The state Adirondack Park Agency has signed off on a new cellphone tower that’s designed to improve coverage for Verizon Wireless customers in the Lake Clear and Saranac Inn areas.

The 89-foot monopole will be disguised at its top to look like a pine tree. It will be located on a hillside off of Forest Home Road, also known as Franklin County Route 18, in the town of Harrietstown. Verizon Wireless will lease a 100 by 100-foot site there from the property’s owner, Roy Warner.

The company plans to install 12 panel antennas on the tower, which will be enclosed in a 33-by-50-foot, fenced-in equipment compound. The APA permit requires a 200-foot “no cutting” zone to protect trees around the tower.

Documents the company filed with the Harrietstown Building Department describe the site as “an important step in Verizon Wireless’ long-term plan to provide safe (including E-911 capability), reliable and uninterrupted wireless telecommunications to the main travel routes and population centers in the Adirondack Park.”

The company says there is “little-to-no existing coverage in the western portions of the town of Harrietstown and the entire town of Santa Clara.”

The new tower will cover the hamlet of Lake Clear, 10 miles west along state Route 30 past the hamlet of Saranac Inn, and along the west side of Upper Saranac Lake to the Fish Creek area. Verizon Wireless also says the site will cover local roads including Fish Hatchery Road, Markham Point Road, Forest Home Road, Kimpton Road, Black Bay Road, Golf Course Road, Church Pond Road “and the homes, businesses and rural communities that surround (Route 30) in the Lake Clear/Saranac Inn area.”

Verizon Wireless spokesman Andrew Testa wrote in an email that the new tower will provide 4G LTE, or fourth-generation long-term evolution services, which is the fastest service available in the Adirondacks for data as well as texting and calling. He said the new tower would be online sometime in 2017.

While the tower will serve Verizon Wireless customers, its APA permit says the company must make space available to other cell service carriers “to the extent that space is available at the then-current market rate customarily charged for such space leases.”

Verizon Wireless initially proposed a 94-foot-tall tower. The APA required a visual analysis of the tower as part of its review, which led to a reduction in the height of the tower by 5 feet and the addition of a simulated tree design with “concealment branching” at the top.
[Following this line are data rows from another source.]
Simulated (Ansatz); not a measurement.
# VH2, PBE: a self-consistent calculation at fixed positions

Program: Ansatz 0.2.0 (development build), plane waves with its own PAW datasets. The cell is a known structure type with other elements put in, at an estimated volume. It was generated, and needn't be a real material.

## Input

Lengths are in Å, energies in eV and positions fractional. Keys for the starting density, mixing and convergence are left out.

“As a result … the proposed simulated tree tower is not considered an adverse visual impact because its height above the canopy line will be within the realm of naturally occurring conditions in the area and the concealment branching will effectively create the impression of a white pine tree,” reads the company’s APA permit.

The APA issued its permit on Tuesday, according to agency spokesman Keith McKeever.

The Harrietstown Zoning Board of Appeals and Planning Board approved the project earlier this year.

The company has started some site work on the property, according to Harrietstown Code Enforcement Officer Ed Randig.